“But for the cowardly and unbelieving and abominable and murderers and immoral persons and sorcerers and idolaters and all liars, their part will be in the lake that burns with fire and brimstone, which is the second death.” (Revelation 21:8)
There are numerous biblical texts that stop me in my tracks and leave me gasping for air. But none intrigue me more than this one. And, one thing in particular I find fascinating and profound.
Cowards don’t make it to Heaven.
The fearful go to hell.
Some translations say “the timid.” We read that and think, “Man, I was always shy. But they send you to hell for that? Who knew?”
This reminds me of a remark concerning those who settled the west in the 19th century: “Only the strong made it. The weak never survived the trip and the cowards never started in the first place.”
In the margin of my Bible above Revelation 21:8 are these words in my scribble: “Look who is leading this sad parade into hell!”
The cowardly. The timid. The fearful.
We think of the Lord’s teachings on “The Parable of the Talents” in Matthew 25. A wealthy man about to leave on an extended trip calls his servants in and entrusts varying amounts of money to each one. To one he gives five talents (said to equal perhaps a thousand dollars in today’s currency), to another two and to a third he gives one talent. He made the decision, Jesus said, “according to the ability of each one.” (Which ought to make clear why some of us were not given the talents of some of the rest of us. Smiley-face goes here.)
At his return, the master called in the servants for an accounting. The first two had done well. But the third, the servant given only one talent, had an alibi.
“Master,” he said, “I knew you to be a hard man. You reap where you do not sow. You gather where you scattered no seed. And, I was afraid.”
“I took your one talent,” he continued, “and hid it in the ground. So–tada!–here it is. You have back what is yours.”
We get the impression the servant was patting himself on the back for his conservatism, his knowledge of his master, and his safekeeping of the money.

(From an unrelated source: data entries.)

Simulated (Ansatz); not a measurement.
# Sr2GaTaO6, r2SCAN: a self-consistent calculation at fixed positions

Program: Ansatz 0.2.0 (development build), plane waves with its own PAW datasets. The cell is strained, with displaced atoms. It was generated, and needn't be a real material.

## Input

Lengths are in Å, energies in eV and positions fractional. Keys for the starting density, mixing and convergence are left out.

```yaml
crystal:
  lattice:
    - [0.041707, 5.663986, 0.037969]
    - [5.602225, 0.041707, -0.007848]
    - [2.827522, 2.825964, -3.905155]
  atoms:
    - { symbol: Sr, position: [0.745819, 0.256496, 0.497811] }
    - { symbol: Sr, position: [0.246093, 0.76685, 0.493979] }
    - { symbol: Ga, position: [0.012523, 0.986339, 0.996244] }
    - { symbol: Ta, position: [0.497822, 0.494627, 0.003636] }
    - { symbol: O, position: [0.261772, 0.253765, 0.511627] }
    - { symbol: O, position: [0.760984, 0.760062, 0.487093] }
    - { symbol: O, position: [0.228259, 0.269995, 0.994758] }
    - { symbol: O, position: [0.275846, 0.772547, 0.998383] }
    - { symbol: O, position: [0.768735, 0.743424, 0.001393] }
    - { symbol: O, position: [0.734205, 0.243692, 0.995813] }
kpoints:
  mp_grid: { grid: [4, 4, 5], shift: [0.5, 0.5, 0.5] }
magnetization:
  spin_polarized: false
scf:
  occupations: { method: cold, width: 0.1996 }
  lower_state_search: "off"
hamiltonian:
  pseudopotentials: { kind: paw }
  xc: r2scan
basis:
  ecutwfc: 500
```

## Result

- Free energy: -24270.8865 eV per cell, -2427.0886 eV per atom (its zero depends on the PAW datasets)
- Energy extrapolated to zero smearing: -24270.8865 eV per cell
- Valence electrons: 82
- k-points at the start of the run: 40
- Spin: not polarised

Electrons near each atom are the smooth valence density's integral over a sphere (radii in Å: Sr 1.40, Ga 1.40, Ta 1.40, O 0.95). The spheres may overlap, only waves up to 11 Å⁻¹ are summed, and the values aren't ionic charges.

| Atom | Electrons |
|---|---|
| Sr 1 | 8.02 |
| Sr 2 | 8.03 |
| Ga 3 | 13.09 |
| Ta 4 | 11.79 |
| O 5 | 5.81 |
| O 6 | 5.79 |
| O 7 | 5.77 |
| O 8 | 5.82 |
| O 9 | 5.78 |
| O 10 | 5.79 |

The master had a different view on it altogether.
“You wicked, lazy slave,” he said. “You knew that I reap where I did not sow, and gather where I scattered no seed. You ought to have put my money in the bank. Then, at my return, I would have received my money back with interest.”
The master then instructed that the one talent be taken from the coward and given to the one with ten talents. As for the coward himself, he was kicked off the team. (Matthew 25:14-30)
The nature of cowardice
Cowardice paralyzes. It freezes you into inaction. Many a soldier has found himself in the middle of a battle unable to move a muscle, fear raging inside his body like a hurricane, locking him into place.
Cowardice prevents you from doing the most important thing in this life: confessing Christ. We pastors see it all the time. People say, “I would do that, preacher, but you know, my mama went to a church of another religion and I wouldn’t want to hurt her.” Or, “I could not live for Jesus and hold the job I have. My job requires me to be tougher than the people I deal with. So, this is not for me.” Or, a popular one is, “I could never do that in front of all those people.”
We recall Jesus saying, “Whoever is ashamed of me and my words in this adulterous generation, of him the Son of Man will also be ashamed when He comes in the glory of His Father with the holy angels” (Mark 8:38). This is serious stuff, friend.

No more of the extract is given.